FX Roundup: Yen spike extends into fourth successive session

By

Sharecast News | 07 Apr, 2016

Updated : 20:10

The yen surged against major crosses on Thursday for a fourth successive session, with the preferred carry trade currency’s safe haven status well and truly intact.

At 1700 BST, the dollar and euro were 1.58% and 1.69% lower versus the yen deepening the previous session’s declines, changing hands at JPY 108.05 and JPY 123.04 respectively.

Overnight, dovish minutes from the US Federal Reserve revealed policymakers discussed the possibility of a rate hike in April but the overall consensus was that the risks from a global economic slowdown meant a cautious approach was needed.

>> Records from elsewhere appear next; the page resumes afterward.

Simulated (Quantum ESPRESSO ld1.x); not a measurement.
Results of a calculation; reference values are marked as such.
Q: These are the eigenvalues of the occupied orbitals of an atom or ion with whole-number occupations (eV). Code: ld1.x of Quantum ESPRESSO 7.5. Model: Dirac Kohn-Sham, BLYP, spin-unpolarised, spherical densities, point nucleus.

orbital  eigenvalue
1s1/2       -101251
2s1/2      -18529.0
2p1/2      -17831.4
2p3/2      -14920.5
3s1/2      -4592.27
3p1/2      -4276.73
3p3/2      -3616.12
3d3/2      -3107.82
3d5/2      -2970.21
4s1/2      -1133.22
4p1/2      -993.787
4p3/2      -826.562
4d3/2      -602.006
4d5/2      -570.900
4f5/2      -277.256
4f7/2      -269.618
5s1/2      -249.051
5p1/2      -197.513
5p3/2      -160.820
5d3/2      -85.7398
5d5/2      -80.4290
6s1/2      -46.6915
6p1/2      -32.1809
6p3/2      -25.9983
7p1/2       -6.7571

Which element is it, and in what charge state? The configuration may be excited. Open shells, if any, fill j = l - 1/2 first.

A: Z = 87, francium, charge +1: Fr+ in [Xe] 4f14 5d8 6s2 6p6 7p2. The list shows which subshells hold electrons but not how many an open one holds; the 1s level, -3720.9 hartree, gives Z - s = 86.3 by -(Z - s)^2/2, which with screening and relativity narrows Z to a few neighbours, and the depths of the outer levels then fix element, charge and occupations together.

The downbeat note worsened short calls on the dollar. Yet, recent Japanese economic data had been weak and the country’s oil imports were at their lowest level since 1998.

Additionally, the Bank of Japan’s latest Tankan survey for March suggested the central bank’s adoption of negative interest rates in January was doing little to convince businesses that inflation was on its way.

The survey showed that companies expected prices to increase by 0.8% on average in the next year, lower than the previous 1% expectation. Over the next three year, expectations are for 1.1% price rises, down from 1.3% expectations.

While Bank of Japan governor Haruhiko Kuroda has said he is 'monitoring the currency', Japanese policymakers have not confirmed any intervention thus far even though USD/JPY breached the psychological JPY111 and JPY 110 levels in a matter of days, with the JPY 108 level breached intraday today.

Craig Erlam, senior market analyst at Oanda, said, “It is almost as if traders are seeking to test the resolve of the Japanese central bank and finance ministry amid talks of possible intervention to put an end to its rapid appreciation. The dollar is now trading at the lowest level since October 2014 against the yen and the sell-off is showing no sign of abating.”

Additionally, Kit Juckes, head of forex at Societe Generale, said, “On the first of February, just before the BOJ's bungled attempt to ease monetary policy, the Bloomberg consensus for USD/JPY in Q4 2016 was 125, with a range of 110-134. Today, the consensus is 118, the range 100-131. That is about as confused as the FX market ever gets!”

“The current spike in positioning represents both a huge capitulation of the bearish yen consensus, and disillusion with the stronger dollar theme as US rate expectations tumble and equity indices fail to benefit from easier policy globally.”

"Japanese portfolio outflows are at historically extreme levels but [...] as expectations around the success of Abenomics in weakening the yen begin to falter, hedge ratios increase," BNP Paribas chipped in.

Nevertheless, the French broker turned less bearish on the USD/yen pair as it came nearer to its mid-year forecast of 108.0.

Meanwhile, overnight respite of commodity currencies did not last. As oil and selected metal futures headed lower, the Australian dollar fell 1.29% versus its US counterpart to change hands at US$0.7501.

The New Zealand dollar also fell 0.82% versus the greenback to change hands at $0.6768. The greenback rose across the board in the Americas up 0.60% versus the Canadian dollar to change hands CAD$1.3168.

A plethora of other commodities currencies headed lower in Latin America, with the dollar rising 1.55%, 0.95%, 1.12% and 1.94% against the Mexican, Colombian and Chilean pesos, and the Brazilian real.

Finally, the pound had yet another subdued session in absence of any major UK data, down 0.35% and 0.17% versus the dollar and euro exchanging at $1.4073 and €1.23690 respectively.

"Real rate spreads are consistent with EURUSD strength," BNP said.